Apple Cider Caramels

Chewy, sweet and buttery caramels with a bite from the reduced apple cider
Prep Time20 mins
Cook Time1 hr
Total Time1 hr 20 mins
Servings: 96 pieces


  • 4 cups apple cider (or 1/2 cup boiled cider)
  • 2 cups heavy cream
  • 1 cup light corn syrup
  • 2 cups granulated sugar
  • 6 tablespoons unsalted butter
  • 1/2 teaspoon salt
  • 1/2 teaspoon cinnamon
  • 1/4 teaspoon nutmeg
  • flaked sea salt for garnish (optional)

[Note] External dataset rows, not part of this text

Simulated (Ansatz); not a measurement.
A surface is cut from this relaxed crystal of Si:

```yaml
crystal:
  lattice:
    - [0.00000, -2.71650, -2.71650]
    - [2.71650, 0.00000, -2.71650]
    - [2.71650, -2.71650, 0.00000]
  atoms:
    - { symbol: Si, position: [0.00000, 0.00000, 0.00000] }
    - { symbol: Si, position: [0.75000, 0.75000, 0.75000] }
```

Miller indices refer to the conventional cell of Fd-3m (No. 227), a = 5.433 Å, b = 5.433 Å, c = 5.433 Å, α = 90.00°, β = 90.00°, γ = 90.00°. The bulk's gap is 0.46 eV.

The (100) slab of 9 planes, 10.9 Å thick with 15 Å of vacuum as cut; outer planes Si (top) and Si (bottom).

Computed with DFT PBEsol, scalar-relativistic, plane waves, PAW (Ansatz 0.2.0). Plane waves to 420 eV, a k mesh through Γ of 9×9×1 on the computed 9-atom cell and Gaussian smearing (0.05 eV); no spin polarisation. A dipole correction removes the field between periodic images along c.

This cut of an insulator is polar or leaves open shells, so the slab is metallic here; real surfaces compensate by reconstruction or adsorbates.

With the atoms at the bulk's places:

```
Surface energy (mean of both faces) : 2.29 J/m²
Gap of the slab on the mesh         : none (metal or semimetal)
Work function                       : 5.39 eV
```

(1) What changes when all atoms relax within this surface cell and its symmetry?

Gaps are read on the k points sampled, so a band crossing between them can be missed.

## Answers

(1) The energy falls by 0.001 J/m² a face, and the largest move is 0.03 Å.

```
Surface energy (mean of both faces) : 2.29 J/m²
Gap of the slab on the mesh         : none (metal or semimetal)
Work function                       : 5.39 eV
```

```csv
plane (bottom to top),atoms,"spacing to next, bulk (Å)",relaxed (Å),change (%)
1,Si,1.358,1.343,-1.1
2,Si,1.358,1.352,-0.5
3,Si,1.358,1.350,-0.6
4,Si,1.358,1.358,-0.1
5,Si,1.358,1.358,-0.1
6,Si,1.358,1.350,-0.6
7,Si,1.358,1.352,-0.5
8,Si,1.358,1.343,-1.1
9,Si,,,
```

  • Lightly grease an 8x8-inch baking pan. Line with parchment paper leaving plenty of overhang on opposite sides to create a sling. Set aside.

To make the boiled cider:

  • Pour the apple cider into a large, heavy-bottom deep saucepan. Cook over medium-high heat and bring to a boil. Watch the saucepan carefully to make sure it doesn’t boil over. The apple cider bubbles up quickly but will settle down after about 5 minutes of boiling. Boil until the cider is reduced to 1/2 cup. May be made ahead of time and refrigerated until needed.

To make the caramels:

  • In a large, heavy-bottom, deep saucepan, combine the heavy cream, corn syrup, sugar, butter, and reduced cider. Heat on high, stirring constantly, until the mixture comes to a boil and the sugar is dissolved. Reduce the heat to medium-high and cook, without stirring, until the caramel reaches 250F on a candy thermometer. This can take between 20 to 30 minutes.
  • Remove from the heat and add the salt, cinnamon and nutmeg. Stir well to combine then carefully pour into the prepared pan. Allow the caramel to set overnight, or at least 12 to 18 hours. Cut into 1 1/2-inch by 1/2-inch pieces. If using, sprinkle the caramels with a few granules of sea salt before wrapping in individual pieces.
  • To wrap individually, cut parchment or wax paper into 4 1/2-inch squares. Once cut the caramels will need to be wrapped or they will spread a little. These are semi-soft caramels when cooked to 248 - 250F. To prevent spreading in the pan, refrigerate the mixture once cut, especially if not wrapping each caramel.